I have always accepted my workload as part of doing the job I love and I don't moan about it.
My ex, though, would get really, really annoyed. He works in a high stress industry and works extremely hard. He would always answer work emails on holiday and seemed to be constantly working.
But he looked at what I had to juggle and would get angry. He'd say the expectations are so unreasonable and the pressures so many that, in his industry, they would take on more staff, people would say 'no' far more often than teachers do.
He got angry about my 'it's just the way it is' comments.
I actually started not telling him when an extra job landed on me (organising sports day, the Christmas play, the school council, a trip for STEM club...) because he'd invariably say 'just say no' or 'I assume you're being paid more for this extra job?'
And something that hasn't been mentioned when talking about going up the pay scale is that you don't get monetary reward for being good at your job, you get it for the extra responsibilities your seniority 'wins' you.

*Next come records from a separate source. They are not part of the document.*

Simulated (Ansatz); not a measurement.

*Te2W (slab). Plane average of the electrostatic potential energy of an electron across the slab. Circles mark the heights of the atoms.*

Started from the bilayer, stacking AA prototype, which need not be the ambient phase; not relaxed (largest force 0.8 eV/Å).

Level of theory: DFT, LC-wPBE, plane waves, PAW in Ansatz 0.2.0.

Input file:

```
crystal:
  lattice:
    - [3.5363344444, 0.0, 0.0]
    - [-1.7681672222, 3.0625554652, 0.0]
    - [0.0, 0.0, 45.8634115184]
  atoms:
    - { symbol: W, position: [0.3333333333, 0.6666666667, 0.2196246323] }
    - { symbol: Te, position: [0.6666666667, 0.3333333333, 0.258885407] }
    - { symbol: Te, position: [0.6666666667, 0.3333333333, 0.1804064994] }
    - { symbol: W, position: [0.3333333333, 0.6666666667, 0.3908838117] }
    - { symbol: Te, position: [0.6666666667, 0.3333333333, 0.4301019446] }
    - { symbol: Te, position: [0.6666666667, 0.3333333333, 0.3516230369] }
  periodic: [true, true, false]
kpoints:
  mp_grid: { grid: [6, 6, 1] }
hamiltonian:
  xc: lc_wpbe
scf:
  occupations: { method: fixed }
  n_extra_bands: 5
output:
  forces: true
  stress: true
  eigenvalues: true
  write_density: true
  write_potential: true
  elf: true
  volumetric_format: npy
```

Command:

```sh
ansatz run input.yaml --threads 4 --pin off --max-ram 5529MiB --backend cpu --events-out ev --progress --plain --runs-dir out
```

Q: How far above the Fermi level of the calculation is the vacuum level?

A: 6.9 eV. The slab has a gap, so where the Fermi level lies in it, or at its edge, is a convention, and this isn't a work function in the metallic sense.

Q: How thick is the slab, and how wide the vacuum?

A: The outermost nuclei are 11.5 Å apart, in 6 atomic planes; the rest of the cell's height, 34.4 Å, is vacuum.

Things like (and I'm primary so this might be different for secondary)
Mentoring student teachers
Leading multiple subject areas
Leading a team or key stage.
Leading on a new school-wide initiative
Re-writing policies
Leading staff training
... it goes on...
We are managers of staff as well as teachers. I am on the upper pay spine and have a TLR, but I manage a large team and am responsible for monitoring, managing and supporting a quite large team of teachers and TAs as well as monitoring and supporting the whole school in my subject area.
When a teacher in my team is off, who arranges cover? I do. We don't have HR to organise it. The Head delegates it.
If a teacher isn't performing, who supports, mentors and monitors? I do.
When the end of Key Stage SATs, time's tables tests, phonics screening...times come round, who administers, assesses and data inputs? I do.
This is becoming more of an issue now with the new Ofsted Framework, which puts the pressure on subject leads to talk about how they are leading their own areas - and relies far less on what the Head says or what the progress data looks like.
I'm not more tired than anyone else. Or more overworked than anyone else.
I'm only saying this because it irritates me that people assume they know what my job is and what it entails because they went to school, or send their children to one.